Hierarchical Web proxy caches descended from the Harvest project [3] are now in wide use. Popular Harvest descendents include the commercial product NetCache [4] and the public-domain Squid caches [20]. Hierarchical Web caches are built as a collective of independent proxy caching servers that share their cache contents through a simple multicast query mechanism using the Internet Cache Protocol (ICP) [19]. The National Laboratory for Applied Network Research has engineered a structure of Squid caches spanning the United States, and is coordinating with participants across the world to build a ``global mesh'' of Web proxy caches.
However, our experiments have shown that hierarchical caches have scalability and coverage problems that manifest themselves in large cache configurations [9]. Other researchers have confirmed these observations [17,6]. The CRISP project is exploring alternative Web cache structures that provide more scalable and efficient structures for large, geographically dispersed collective Web caches. The key idea behind the CRISP Web cache architecture is to supplement each caching server's local cache directory (i.e. the index of all the documents the server holds locally) with an independently managed global directory that allows it to locate objects cached at other servers. This frees the individual caching servers from responding to directory queries, and allows the global directory to scale independently of the caches themselves.
A CRISP cache (shown in Figure 1) consists of a set of caching servers (proxies), which directly field requests from clients/browsers, and a mapping service, which is responsible for maintaining the global directory of objects stored in the caching servers. On a local cache miss, each caching server queries the mapping service to determine if the object is resident elsewhere in the collective cache. If the mapping service reports a hit, then the object is fetched directly from the peer caching server. Caching servers keep the global directory current by reporting object fetches and evictions to the mapping service.
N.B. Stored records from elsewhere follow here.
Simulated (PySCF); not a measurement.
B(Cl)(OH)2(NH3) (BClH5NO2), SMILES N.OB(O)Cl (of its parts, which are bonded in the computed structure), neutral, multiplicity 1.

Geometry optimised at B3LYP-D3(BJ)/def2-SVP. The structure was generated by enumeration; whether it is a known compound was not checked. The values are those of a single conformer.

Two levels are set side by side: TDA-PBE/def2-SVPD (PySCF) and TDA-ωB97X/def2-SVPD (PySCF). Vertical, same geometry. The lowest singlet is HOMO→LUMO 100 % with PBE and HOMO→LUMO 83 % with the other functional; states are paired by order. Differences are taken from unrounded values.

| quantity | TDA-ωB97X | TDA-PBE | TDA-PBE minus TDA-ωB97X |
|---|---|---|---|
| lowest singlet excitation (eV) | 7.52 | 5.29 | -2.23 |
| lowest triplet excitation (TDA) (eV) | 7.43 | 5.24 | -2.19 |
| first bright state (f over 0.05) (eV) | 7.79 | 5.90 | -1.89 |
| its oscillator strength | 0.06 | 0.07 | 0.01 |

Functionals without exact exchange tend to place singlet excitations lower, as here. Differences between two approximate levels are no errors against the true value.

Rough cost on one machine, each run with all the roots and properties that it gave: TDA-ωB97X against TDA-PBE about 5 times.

The key design issue for a CRISP cache is the structure of the mapping service. Several factors influence the placement of proxies for a particular environment; likewise, different proxy organizations dictate different structures for the mapping service. The first CRISP prototype [10] was based on a set of independent mapping servers, each maintaining an exclusive portion of the global directory. This model is well-suited to typical ISP environments in which proxies are ``close'' to each other with respect to network latency, and the cost of a mapping service probe is small compared to the total perceived client latency. In this paper we describe extensions to this structure that replicate some or all of the global directory in order to reduce query latency in large cache configurations.
As a basis for evaluating the CRISP cache architecture, we implemented several CRISP variants in Crispy Squid, an extension to a recent Squid release. Crispy Squid introduces a configurable CRISP mapping service to replace the multicast ICP probes used in Squid and other Harvest-derived caches. Crispy Squid caches can deliver hit ratios equal to or better than ICP caches, with lower query costs for both hits and misses. Moreover, a replicated global directory can reduce query latency further by removing network communication from the critical path of probes, at the expense of higher overhead to store and manage the replicas. Crispy Squid supports several alternatives for managing replicated directories that exploit the observed properties of Web access to reduce this overhead, while delivering close to ideal hit ratios.
Our primary approach to evaluating Web cache prototypes is to subject them to traffic loads corresponding to real Web access traces, which are now widely available. To support our experiments we have developed a suite of tools called Proxycizer for replaying Web traces under controlled conditions. Proxycizer accommodates multiple trace formats, allows a choice of request timing properties for average-case or worst-case analysis, and can emulate a variety of Web server characteristics.
This paper is organized as follows. Section 2 summarizes the problems with hierarchical ICP caches, and outlines a range of CRISP alternatives that respond to the factors influencing Web cache design. Section 3 describes the implementation of configurable CRISP caches in Crispy Squid. Section 4 describes our experimental methodology and the Proxycizer package for evaluating performance of Web caches by subjecting them to trace-driven load. We conclude in Section 5.